The violent videogame witch hunt continues

The big push to blame videogames for the Newtown massacre has been bubbling along beneath the far higher-profile effort to push gun control laws.  Now comes an oddly-written story in the New York Daily News which repeatedly asserts that shooter Adam Lanza might have been trying to “replay a scenario” from one of his favorite games… without telling readers which game, or scenario, he was supposedly replaying.  

That’s a rather suspicious detail to omit, isn’t it?  The claim is made several times during the story, and there’s a photo of a scene from “Call of Duty: Black Ops 2” accompanied by a legend which asserts that game is “among one [sic] of the violent video games being associated with gun violence in minors.”  But the reader is given no empirical evidence to evaluate the assertion.

Instead, we get yet another breathless report that Lanza owned “dozens, if not hundreds, of graphically violent video games,” which could be valued at “thousands of dollars.”  In other words, he was just like every other teenage or twentysomething male in modern America.  This is a long and deep stretch of guilt by association, unfortunately aided by Wayne LaPierre of the National Rifle Association coming out against videogames with his rhetorical guns blazing, shortly after the Newtown massacre occurred.  
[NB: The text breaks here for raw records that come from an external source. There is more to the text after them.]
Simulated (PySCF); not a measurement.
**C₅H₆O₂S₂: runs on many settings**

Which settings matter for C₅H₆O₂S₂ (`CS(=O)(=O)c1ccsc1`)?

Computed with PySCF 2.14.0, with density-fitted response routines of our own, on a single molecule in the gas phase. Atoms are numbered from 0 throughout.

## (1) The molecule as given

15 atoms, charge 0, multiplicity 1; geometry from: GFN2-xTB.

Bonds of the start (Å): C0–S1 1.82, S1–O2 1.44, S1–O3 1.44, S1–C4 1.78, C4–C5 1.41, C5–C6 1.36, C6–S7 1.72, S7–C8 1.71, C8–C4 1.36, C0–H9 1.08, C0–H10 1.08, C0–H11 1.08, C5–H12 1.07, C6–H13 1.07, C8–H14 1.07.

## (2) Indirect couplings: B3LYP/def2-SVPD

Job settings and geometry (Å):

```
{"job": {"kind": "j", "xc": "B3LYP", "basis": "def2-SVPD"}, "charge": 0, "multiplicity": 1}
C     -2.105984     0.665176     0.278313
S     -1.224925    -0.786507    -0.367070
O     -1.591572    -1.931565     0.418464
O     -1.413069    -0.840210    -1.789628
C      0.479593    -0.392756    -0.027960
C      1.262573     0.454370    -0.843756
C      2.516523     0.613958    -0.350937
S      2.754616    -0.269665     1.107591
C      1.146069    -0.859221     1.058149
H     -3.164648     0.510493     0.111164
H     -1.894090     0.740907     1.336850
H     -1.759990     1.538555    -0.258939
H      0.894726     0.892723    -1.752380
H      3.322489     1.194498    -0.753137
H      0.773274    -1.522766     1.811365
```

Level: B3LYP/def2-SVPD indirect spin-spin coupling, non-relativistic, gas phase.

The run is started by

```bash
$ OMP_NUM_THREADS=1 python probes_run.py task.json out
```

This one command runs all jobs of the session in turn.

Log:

Anything to avoid asking tough questions about how we deal with actual mental illness problems, or transmit positive values to young people, I suppose.  A witch hunt against videogames keeps the public feeling nice and paranoid, while removing more of the responsibility for child-rearing from harried parents.  Those parents would certainly be well within their rights to deny any minor child access to “Call of Duty: Black Ops 2,” or any other game they find inappropriate… but it’s easier to simply voice vague support for banning, taxing, or regulating the problem away.